Stray dogs, cats, puppies and kittens are accepted at no charge. We also accept all owner surrendered cats & kittens at no charge, donations are deeply appreciated. If you have found a canine or have a dog/puppy you no longer can care for and are not located in Coshocton County, please contact your local county dog pound & humane societies for assistance options first.

Owner surrendered canines are accepted at a $25.00 county service fee. This is for both in county & out of county owner surrendered dogs/large puppies, smaller litters of puppies under 3 months are $25 per litter. If you originally adopted the animal from a neighboring shelter or organization, please contact them first regarding return policies & options. It is in the best interest of the animal to be returned to the facility or rescue organization familiar with the animal. If this is not an option, we are happy to assist you. 

We receive many owner surrenders each week, often they are house cats or unwanted dogs who have been in the homes they’re being removed from for many years. The stress of being left behind can negatively affect certain animals more than others–and it’s important to consider the following.

Many variables enter into whether or not an animal will thrive in the shelter environment. The shelter workers are often overwhelmed by the expectations individuals place upon them in reference to their discarded pet(s). Keep in mind how many discarded animals are cared for by these individuals each day, and that no promises can be made in reference to adoption guarantees. 

Having your pet spayed or neutered and in good health will increase the chances of it being adoptable.

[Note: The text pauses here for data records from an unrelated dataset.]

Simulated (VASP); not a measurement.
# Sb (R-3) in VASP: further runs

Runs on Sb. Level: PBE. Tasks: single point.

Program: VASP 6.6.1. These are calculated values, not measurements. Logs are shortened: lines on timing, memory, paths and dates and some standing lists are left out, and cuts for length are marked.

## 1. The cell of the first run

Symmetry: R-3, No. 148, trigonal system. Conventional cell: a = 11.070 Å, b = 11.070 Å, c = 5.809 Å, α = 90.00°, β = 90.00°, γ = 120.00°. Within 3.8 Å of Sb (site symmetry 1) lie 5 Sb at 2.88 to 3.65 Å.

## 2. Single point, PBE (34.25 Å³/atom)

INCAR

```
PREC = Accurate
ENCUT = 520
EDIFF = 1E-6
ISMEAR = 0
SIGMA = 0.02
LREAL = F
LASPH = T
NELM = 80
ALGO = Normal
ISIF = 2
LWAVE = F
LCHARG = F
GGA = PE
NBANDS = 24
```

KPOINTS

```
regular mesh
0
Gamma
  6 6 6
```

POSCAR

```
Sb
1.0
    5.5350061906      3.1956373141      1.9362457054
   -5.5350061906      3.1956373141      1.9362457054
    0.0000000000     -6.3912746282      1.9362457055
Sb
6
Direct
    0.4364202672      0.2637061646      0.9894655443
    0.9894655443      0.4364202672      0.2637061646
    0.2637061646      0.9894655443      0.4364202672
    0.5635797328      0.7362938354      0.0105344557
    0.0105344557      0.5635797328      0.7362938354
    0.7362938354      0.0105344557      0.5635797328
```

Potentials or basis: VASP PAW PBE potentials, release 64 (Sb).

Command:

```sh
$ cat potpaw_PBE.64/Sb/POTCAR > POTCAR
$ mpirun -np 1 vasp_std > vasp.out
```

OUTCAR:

It is important to note, adoptable canines are successfully re-homed and pulled for rescue/transfer at a far higher rate than adoptable felines.

We strive to be a limited euthanasia shelter, as all shelters do, while providing one of the only remaining open admission shelters in the state.

Its also important to note that cats and kittens are far more prone to shelter stress/health related issues. This is often due to longer stays, stress, and failure to thrive. Leaving home is psychologically & emotionally difficult for them, no matter the circumstances and despite our best efforts. 

We accept feral felines and strays, mothers and kittens in all conditions, in addition to beloved pets. We provide all with high quality food, treats, cuddly shelter spaces and a stable care environment while they are with us. We do the same for our canines, small domestics & exotics received as well. Urgent cases of illness, chronic conditions, or injury are also seen by a veterinarian or receive comfort care & treatment in shelter.

On average, we care for 75-100+ animals at a time. Our cleaning staff & volunteers dedicate hundreds of hours to the unwanted animals we care for each week, M-Sun. We receive thousands of animals a year and operate on a limited budget. We do what we can for all who enter.

Things to ask yourself before surrendering:
• Can you place your pet with a family member, co-worker, or friend? Work your personal network for individuals or families who might be a good match for your pet.
If you’re surrendering your pet for a behavior problem, ask yourself if the animal gets enough exercise and mental stimulation through toys and social time. Boredom and pent up energy are the origins of many behavior problems such as chewing and barking.

• Have you consulted your veterinarian, a professional trainer, or behaviorist for help?
If you’re surrendering your pet for house breaking trouble, many times this behavior is linked to stress. Even subtle changes in the home (and certainly new pets or people) can disrupt an animal’s habits. Not cleaning a litter box often enough, or not walking a dog sufficiently or keeping the yard free of waste can result in animals soiling inappropriately. 

• If you are surrendering a pet because of a challenge you do not want to deal with, keep in mind that a stranger may not want to deal with it either. This decreases the chance of the pet being adopted to a new home.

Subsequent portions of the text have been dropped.